Scala Radio Book Club: Afterlives by Abdulrazak Gurnah

Winner of the Nobel Prize in Literature 2021

Author: David MayPublished 2nd Dec 2021

In the Scala Radio Book Club this week (2nd December), Mark chatted to Abdulrazak Gurnah, the winner of the Nobel Prize for Literature 2021, on his latest novel Afterlives.

Afterlives follows a disparate group of individuals who are caught up in the conflagration of the First World War.

Restless, ambitious Ilyas was stolen from his parents by the Schutzruppe askari, the German colonial troops; after years away, he returns to his village to find his parents gone, and his sister Afiya given away.

Hamza was not stolen, but was sold; he has come of age in the army, at the right hand of an officer whose control has ensured his protection but marked him for life. Hamza does not have words for how the war ended for him. Returning to the town of his childhood, all he wants is work, however humble, and security - and the beautiful Afiya.

The century is young. The Germans and the British and the French and the Belgians and whoever else have drawn their maps and signed their treaties and divided up Africa. As they seek complete dominion they are forced to extinguish revolt after revolt by the colonised. The conflict in Europe opens another arena in east Africa where a brutal war devastates the landscape.

As these interlinked friends and survivors come and go, live and work and fall in love, the shadow of a new war lengthens and darkens, ready to snatch them up and carry them away.

Mark wanted to know more about how Abdulrazak wrote his novel. ‘What is fascinating about this book, is that you touch on all this history and but at the same time, you never leave the very small world of the four main characters. I must ask you though, towards the end of the book, it does speed up. It almost hurtles towards quite a breathless conclusion, which made me slow down when I was reading it. To leave a reader wanting to know a little more about the life and story of one of the characters, why did you choose to conclude Afterlives that way?’

‘Well, it's a journalistic investigation that eventually unearths what happened to this poor central figure,’ Abdulrazak said. ‘So, he uses his skills to some extent to follow through the various paths and find out what actually happened. He tells it as part of a project to find out what happened to this person.’

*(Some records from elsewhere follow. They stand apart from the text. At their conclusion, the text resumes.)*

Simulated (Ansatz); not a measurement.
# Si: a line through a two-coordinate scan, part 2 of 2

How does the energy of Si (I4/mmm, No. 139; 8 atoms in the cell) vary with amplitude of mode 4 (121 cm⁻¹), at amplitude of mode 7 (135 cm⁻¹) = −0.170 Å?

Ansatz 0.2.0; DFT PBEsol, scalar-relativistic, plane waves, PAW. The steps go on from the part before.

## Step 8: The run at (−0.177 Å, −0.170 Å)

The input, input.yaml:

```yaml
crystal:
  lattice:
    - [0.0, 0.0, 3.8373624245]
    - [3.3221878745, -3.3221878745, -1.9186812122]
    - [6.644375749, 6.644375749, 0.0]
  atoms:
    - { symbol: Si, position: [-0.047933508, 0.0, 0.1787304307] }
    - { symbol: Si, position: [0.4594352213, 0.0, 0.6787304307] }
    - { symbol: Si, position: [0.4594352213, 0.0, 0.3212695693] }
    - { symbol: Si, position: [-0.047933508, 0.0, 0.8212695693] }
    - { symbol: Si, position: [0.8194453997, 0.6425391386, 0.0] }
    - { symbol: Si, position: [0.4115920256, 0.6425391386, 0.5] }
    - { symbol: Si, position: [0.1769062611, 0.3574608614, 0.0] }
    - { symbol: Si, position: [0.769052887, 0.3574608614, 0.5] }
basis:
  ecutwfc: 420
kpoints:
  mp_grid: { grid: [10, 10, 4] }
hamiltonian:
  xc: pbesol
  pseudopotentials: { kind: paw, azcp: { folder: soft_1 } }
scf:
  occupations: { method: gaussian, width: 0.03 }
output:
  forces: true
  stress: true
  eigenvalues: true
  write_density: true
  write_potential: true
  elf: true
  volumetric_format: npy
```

Mark then turned his attention to Abdulrazak winning the Nobel Prize for Literature. ‘As a recipient of the Nobel Prize for Literature this year, how does this come about? How did you qualify?’

‘I don't know! They just rang me and said, “Do you want it?” At first, I thought they were joking. I know they have a rather complicated and lengthy period of thinking about who the candidate is going to be. I was just thoroughly delighted.’

Mark asked, ‘What difference has this made in terms of recognition, stature for your work, and, I suppose, sales?’

‘It's a huge, huge thing. Everybody in the world has heard of it. You don't even have to be interested in literature. There is that first great outburst of information that everybody gets to hear about. A lot of people are interested in reading the books and the sales, from what I hear, are good, but it takes a little while before the information reaches the writer. It is absolutely wonderful though.’